Wordsmith

Friday, January 29, 2010

Today.  It's so cold that the cars look like rocket ships, spitting out smoke from their tail pipes as they climb into the freezing nothingness of space.  Yesterday it was hot and limpid as I learned how to say goodbye.  Last week, I was in third grade, crying as I realized that I was just not smart enough.  Last month, I was crying because I had no words to use.

Now I have words.  Buckets and fistfuls and lifetimes of words.  I have English words and French words and Spanish words and Japanese words and Hawaiian words and happysadgladmad words.  That's a lot more than I had last month.  

Sometimes, I wonder what it will be like, to have a life full of words.  I wonder when I will finally get to the point where I eat words for breakfast, play with words on the swing set, dream about words as if they were my one true love.  I already know that my life is filling with words, from big words to little words to words that I will never speak.  I decided, somewhere between my first Aa Bb practicing to the time in 6th grade when I wrote my first book, that my life would always be full of words.  I love them.  They are everything to me.  They run through my head all day, narrate what I see in front of me as if I am reading an endless story.  "She smiled, thoughtfully.  You could see all of her hopes and dreams in that smile, a great wide door to her soul where her eyes are the windows."  Most of the time I don't even notice them.

It's a lonely profession, wordsmith, because words can be ornery little things, and when they are it can take hours to untangle them from the brambles of distraction and pull out the string of words that you need.  In that way, I was built to be a writer.  I've always been lonely, and usually I sort of like it.  It's only when I'm sitting in my health class or my study hall and everyone around me is talking and laughing and joking and I'm reading a book or wishing that I could write, when I choke on the urge to say, "I wanna be friends, too".  

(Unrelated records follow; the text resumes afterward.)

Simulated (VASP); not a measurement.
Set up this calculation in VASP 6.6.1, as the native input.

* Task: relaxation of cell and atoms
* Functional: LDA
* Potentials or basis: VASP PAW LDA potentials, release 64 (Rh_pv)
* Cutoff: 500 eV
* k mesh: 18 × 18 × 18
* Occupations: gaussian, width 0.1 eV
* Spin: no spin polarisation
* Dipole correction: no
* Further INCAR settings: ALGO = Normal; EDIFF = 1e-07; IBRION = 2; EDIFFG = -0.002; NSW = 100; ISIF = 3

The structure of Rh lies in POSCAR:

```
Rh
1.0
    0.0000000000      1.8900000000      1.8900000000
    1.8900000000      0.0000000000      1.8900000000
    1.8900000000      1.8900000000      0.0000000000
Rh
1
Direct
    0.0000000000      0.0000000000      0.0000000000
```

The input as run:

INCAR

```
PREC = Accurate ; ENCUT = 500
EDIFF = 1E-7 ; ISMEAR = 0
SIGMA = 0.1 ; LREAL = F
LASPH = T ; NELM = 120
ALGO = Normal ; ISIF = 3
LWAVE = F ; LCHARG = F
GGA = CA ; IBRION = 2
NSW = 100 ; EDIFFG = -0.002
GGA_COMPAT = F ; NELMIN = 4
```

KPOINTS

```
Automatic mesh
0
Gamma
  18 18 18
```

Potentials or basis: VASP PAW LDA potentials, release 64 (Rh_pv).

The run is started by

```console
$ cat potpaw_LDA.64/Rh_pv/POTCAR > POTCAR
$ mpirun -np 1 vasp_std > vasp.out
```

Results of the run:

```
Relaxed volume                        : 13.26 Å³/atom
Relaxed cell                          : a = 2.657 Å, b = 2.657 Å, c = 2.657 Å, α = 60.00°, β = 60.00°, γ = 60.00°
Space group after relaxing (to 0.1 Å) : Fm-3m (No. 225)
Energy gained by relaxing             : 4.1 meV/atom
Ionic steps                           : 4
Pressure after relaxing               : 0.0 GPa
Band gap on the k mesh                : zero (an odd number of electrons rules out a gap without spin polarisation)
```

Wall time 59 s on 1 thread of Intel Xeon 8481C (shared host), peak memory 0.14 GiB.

I like the taste that you get in your mouth when it is bitterly cold outside.  It's like you have a well of freezing water bubbling up from your tongue, so that you're never thirsty and you always have that clear taste.  Water.  I mean, really, how do you describe the taste of water to anyone?  I feel like I'm trying to do that, when I write.  Describing water, or describing the look in a child's eyes, or the way a hand can fit perfectly in another.  It's something you have to know for yourself.

When will my words start being full of life, too?  A life full of words full of life.  When will I be able to write something down, hand it to someone, and when they read it they can taste frost just like I do?  They can come back to me and say, "Wow, that's the best thing I've ever read!  I've never thought about things that way before."  And I can be proud and say, "Thank you" like every gentleperson should, but secretly inside have that narrator saying "Watch her as she smiles.  This author wrote words that touch other people.  She's interacting with hundreds, thousands, millions!  Look at that twinge of pride smirking in the corner of her wrinkly, twisty mouth.  Look at the way she tries to hide it."  When will I be able to meet someone on the street, and say "I wrote a book!"  And they'll say "Oh yeah, I read that!" and then I won't have to be lonely anymore?

2 comments:

Lana Pualani said...

dear ms. wordsmith.
i wish i could write like you. you're so talented at writing. i've told you before, and i'm telling you again, that your use of words is so skilled. so fun to read. so eloquent. i absolutely LOVE reading your blogs, sweet cheeks. and keep working on that novel. im dying to read it :]

Caroline said...

oh dain,
i gotta call you dain today. because i dunno, i guess its just cuz its what i'm gonna do. about ten reasons ran through my head as i was writing that last sentence. didn't like any of them. show i chucked it. and said i dunno, instead of explaining. see that's the thing. i can't find the words to describe, so i give in, give up, and you describe what you want how you want to because you have the words to do it. so proud and jealous of that. love you girl.